Centered Yoga
What is Centered Yoga?
Centered Yoga is a method perfected by Dona Holleman, deriving from her personal experience and encounter with the philosophy of Krishnamurti, the Hatha Yoga of B.K.S. Iyengar, the shaman religion of Castaneda and her friendship with Vanda Scaravelli.
It is based on the Eight Vital Principles for practice:
- \The meditative state of mind or the ‘not-doing’ of the mind;
- \Relaxation or the ‘not-doing’ of the physical body;
- \Intent or the ‘not-doing’ of visualisation;
- \ Rooting or the use of gravity;
- \Centering or the awareness of hara;
- \Aligning;
- \Breathing;
- \Elongating.
In the ’60s, Dona encountered Krishnamurti, with whom she held long conversations at Gstaad in Switzerkand, and due to his teaching she changed the concept of meditative mind and the total attention or ‘non-doing’ of the mind, that is, trusting in the ancient brain so as to perform the asanas, counterposed to the modern one of thought. Where this concept is an arrival point for practice in the Sutra of Patanjali (Dhyana), for Dona it is the fundamental starting point.
Through Krishnamurti Dona would meet B.K.S. Iyengar and, at two different moments in 1964 and 1969, she would go to India for him to give her precious master-student teaching directly. From him she would learn the traditional discipline and physical techniques of the practice of Hatha yoga, whence she would draw the principles of alignment and lengthening.
She would be the one to first introduce Hatha yoga in the style of Iyengar to Europe; in fact, between 1964 and 1969 she founded the B.K.S. Iyengar Yoga Work Group in the Netherlands and started training teachers. She worked with Victor van Kooten, Angela Farmer, John Schumacher, Patricia Walden, Maxine Tobias, Mary Stewart, Gabriela Giubilaro, Emilia Pagani and many more.
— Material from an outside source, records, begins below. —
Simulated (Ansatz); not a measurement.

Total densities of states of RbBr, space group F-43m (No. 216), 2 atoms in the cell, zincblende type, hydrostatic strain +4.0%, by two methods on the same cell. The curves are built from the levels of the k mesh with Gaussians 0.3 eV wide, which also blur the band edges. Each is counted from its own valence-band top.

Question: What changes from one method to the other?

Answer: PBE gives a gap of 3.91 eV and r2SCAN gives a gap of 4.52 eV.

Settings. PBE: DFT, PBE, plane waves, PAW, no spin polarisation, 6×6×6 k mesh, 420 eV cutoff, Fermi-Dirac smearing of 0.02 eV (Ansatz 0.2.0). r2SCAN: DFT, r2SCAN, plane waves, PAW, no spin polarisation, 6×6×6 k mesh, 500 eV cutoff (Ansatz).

In the ‘80s she would distance herself from the international Iyengar community, but continue to follow the basics of the teaching received from the great master in her practice and studies, inviting all her students to follow the pure, original tradition of the method.
Castaneda and the ancient shaman wisdom of Don Juan inspired her in her third vital principle, intention, that is, the force that moves the Universe and is used to carry out the asanas, visualising the process of what is to happen.
With her friend and mentor Vanda Scaravelli she took the techniques of breathing and the bandhas further, without which harmonious practice and a plastic body would not be possible, and yoga would be a mere physical exercise.
In 1980 Dona read The thinking body by Mable Todd, a fundamental text that would enrich and change her already mature practice. The encounter with the work of Todd would trigger the fourth and fifth vital principles of Centered Yoga, rooting or the use of the force of gravity (drive and counter), and centering.
For the second principle, relaxation of the body, or the ‘non-doing’ of the body, Dona was inspired by the Taoist concept of del wei-wu-wei, that is, ‘doing-without-doing’. Aligning the body with the force of gravity and receiving its force of rebound, we manage to channel our energy into hara (the centre of the body) in both descent and ascent, hence diminishing the physical body’s power of resistance and increasing the energetic body’s vital force, reasserting the meaning of the word a-sana (position without effort).
For the Eight Vital Principles to work, they must be applied concretely and at the same time, like white light that decomposes to become a rainbow.